On the Beat | By Wong Chun Wai

When integrity and trust fail


Businessmen with titles who siphon money meant for projects into their own pockets have to be brought to justice. These loans are meant to support projects, not for their personal expenditures and indulgences. —123rf

IT is common knowledge that most of our top business tycoons have, at some point in their careers, made flawed decisions that led to losses.

None of these big names have had easy paths to where they are. They have often put their company’s money, or their own, into ventures that failed to return any profits or worse, even failed to take off.

Not every deal is a successful one although we would like to think that these business personalities have all the answers.

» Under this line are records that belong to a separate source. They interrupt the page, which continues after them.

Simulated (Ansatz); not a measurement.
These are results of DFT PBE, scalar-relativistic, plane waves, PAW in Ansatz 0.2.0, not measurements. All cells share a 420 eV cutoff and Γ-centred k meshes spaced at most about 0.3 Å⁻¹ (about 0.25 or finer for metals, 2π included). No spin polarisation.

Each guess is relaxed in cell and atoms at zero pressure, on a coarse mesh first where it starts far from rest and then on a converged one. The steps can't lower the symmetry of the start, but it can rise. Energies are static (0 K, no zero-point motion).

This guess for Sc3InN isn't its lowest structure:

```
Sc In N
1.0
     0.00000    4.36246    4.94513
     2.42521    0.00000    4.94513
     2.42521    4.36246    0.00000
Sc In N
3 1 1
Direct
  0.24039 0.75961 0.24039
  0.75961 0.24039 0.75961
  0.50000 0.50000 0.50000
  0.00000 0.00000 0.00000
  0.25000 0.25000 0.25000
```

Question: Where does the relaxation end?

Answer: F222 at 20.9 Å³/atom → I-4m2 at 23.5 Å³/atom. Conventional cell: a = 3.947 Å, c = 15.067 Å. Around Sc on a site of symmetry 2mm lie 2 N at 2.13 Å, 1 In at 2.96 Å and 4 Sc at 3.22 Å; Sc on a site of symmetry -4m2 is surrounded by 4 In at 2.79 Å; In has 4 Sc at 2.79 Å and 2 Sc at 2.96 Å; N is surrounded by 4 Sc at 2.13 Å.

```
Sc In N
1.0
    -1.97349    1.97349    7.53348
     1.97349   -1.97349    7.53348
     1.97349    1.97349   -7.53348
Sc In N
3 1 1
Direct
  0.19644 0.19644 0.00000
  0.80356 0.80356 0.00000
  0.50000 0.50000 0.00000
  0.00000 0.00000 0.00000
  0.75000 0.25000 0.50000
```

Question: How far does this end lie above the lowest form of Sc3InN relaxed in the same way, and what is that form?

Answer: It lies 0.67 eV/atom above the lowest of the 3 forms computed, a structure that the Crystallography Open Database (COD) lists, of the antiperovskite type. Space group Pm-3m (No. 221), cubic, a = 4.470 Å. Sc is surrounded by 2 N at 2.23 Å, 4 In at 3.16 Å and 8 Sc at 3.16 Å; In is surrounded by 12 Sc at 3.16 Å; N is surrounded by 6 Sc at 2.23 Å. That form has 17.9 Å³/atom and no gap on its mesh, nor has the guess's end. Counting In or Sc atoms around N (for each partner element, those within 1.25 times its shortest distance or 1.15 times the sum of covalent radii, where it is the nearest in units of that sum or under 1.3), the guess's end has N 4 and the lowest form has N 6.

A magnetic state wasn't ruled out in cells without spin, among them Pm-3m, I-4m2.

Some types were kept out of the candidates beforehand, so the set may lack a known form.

We like to see them as symbols of success, with brilliant minds and the Midas touch; as people incapable of making blunders. However, risk-taking and failure are simply intrinsic parts of any business.

But a faulty business decision is not the same as failed integrity or abuse of trust for personal gain. In fact, they are the opposite.

Siphoning off multimillion bank loans meant for a company project to finance a lifestyle of luxury and indulgence is certainly unacceptable. This could include acquisition of opulent homes overseas and expensive liquor, among others.

Worse, while most of the money from the loans is spent, the project remains stalled, and a white knight has to be sought to clean up the mess.

For sure, the poor contractors would not have been paid and, in turn, the workers.

Malaysians are by now getting used to reading about some businessmen with Tan Sri titles being arrested, remanded, and investigated for various alleged crimes including money laundering.

Luxury cars, expensive watches, and jewellery are usually seized while bank accounts, both personal and their company’s, are frozen by the enforcement agencies.

It would not be wrong to suggest that we have even lost interest in cases involving a criminal Datuk or Datuk Seri – they’re just so prevalent nowadays. There is only excitement when a Tan Sri is implicated.

These arrests make big news, and the identities of these personalities are often speculated about quite accurately. After all, Malaysia is a small country and it is hard to keep these things a secret, but Malaysians also want to see these errant figures being formally charged in the courts.

Many high-profile cases seem to have quietly faded away after a while, leaving many of us wondering why. Is it because there are insufficient grounds to charge them or are there other reasons that the public can only speculate about, rightly or wrongly?

It doesn’t help the authorities if these cases turn cold, whether they involve the police or the Malaysian Anti-Corruption Commission.

More importantly, the recent cases of abuses of financial resources raises ethical, economic, and legal concerns.

Bank loans provide businesses with capital to grow, innovate, and sustain operations – not to fulfil personal delights.

Our institutions extend these loans based on trust, business plans, and the borrower’s plans, projections, and credibility.

It is fraud when loans are redirected towards something else under the pretext of developing the business project. Those who do so are not mere failed businessmen, they are criminals who have failed to uphold integrity and credibility.

They have betrayed the institutions, including banks, that provided the support.

But there is also another serious question: What has happened to the auditors, internal and external, and bank officials, who are supposed to keep track of such projects, and how the money has been used?

These abuses, at so many levels, are disturbing and chilling, as they are a clear reflection of deep ethical rot. They also mean weaknesses in monitoring mechanisms.

There are legal, enforcement, and regulatory areas that need improvement.

When professional bodies and experts are implicated, it takes on another dimension because they are seen to have willingly engaged in deceit and fraud. It no longer involves one dishonest individual but a trail of bad actors leveraging on connections and falsifying documentation while hiding away facts and figures.

When accountability flies out of the windows of accounting firms, then we have hit rock bottom.

If there is a lesson to be learnt here, it’s that we should not be so quick to award titles and honours, and highlight superficial successes.

They may have a Tan Sri to their names but they are failures if they have no ethics. These crooks don’t deserve any badge of honour, and any they wear should be taken away.